I walk around the back side of my pile to mine the strip of leaves along the rear wall. Last weekend, I’d carved down about halfway, creating a bench of sorts. Reaching over the wire fence, I plunge the pitchfork into the caches of dry brittle leaves in the two corners and toss the crumbly leaves onto the top. Having excavated two rows of leaves already this spring, I’ve reached the inner sanctum of my pile, unearthing the swath of leaves mower-mulched by my across-the-street neighbor and dragged up onto the pile en masse. The crumbly leaves are easy to extract and make good fresh fodder to spread across the top of my pile.

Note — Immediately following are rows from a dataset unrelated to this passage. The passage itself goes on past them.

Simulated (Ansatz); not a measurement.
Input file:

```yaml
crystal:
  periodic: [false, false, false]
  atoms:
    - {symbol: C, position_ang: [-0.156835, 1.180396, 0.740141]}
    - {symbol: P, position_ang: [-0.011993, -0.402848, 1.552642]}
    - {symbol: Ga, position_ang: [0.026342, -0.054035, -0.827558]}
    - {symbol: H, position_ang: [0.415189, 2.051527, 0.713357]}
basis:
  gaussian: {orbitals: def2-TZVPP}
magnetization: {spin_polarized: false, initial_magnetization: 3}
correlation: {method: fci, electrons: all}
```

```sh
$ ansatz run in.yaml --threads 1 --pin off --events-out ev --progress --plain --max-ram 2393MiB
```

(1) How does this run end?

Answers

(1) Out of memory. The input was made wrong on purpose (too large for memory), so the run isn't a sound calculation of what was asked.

I dig out this back bench of leaf mold all the way to the ground, fashioning a vertical wall that is moist and rich in the center. The two tallest logs along the back, now unbound by the crush of leaves, yet still connected by the length of wire fencing stapled to their decaying skins of bark, teeter in place. I rock one of the log pilings loose from its mooring and examine the impression it has made upon my pile. Where log has faced leaf mold for these past few months is a vein of rich, dark crumbly rot, seething with roly-polys. The log is rotting away faster than the leaves; it’s another sign of how the log walls of my pile help seed my pile with the microbial actors so important to decay. I set the log back in place, and shore up its footing by kicking a wedge of firewood underneath it.
I finish the half-hour’s work on my pile by tidying up the front, trimming a row of loose moldy leaves from the base to stack up onto the top. My pile is now less a heap than a construct. Once wide and sprawling, it’s now tall and compact. My pile is steadily consuming itself, a process of entropy and attrition aided by my fididdling of pulling layers of raw, even untouched leaves from these lower reaches out to upper edges and top. My goal, as always, is to keep my pile chest-high by borrowing from the front and back, in the process basically turning the heap inside out and upside down. Wandering in place.
It is child’s play, this playing in the dirt. I’ll soon add insertions of green grass clippings from the season’s first mow and further kitchen scraps and what else as I go, to thoroughly mix the old brown leaves that have been entombed since the fall with the fresh growth of spring. I’m continually thankful that my pile keeps me connected to such simple pleasures, and with mother earth.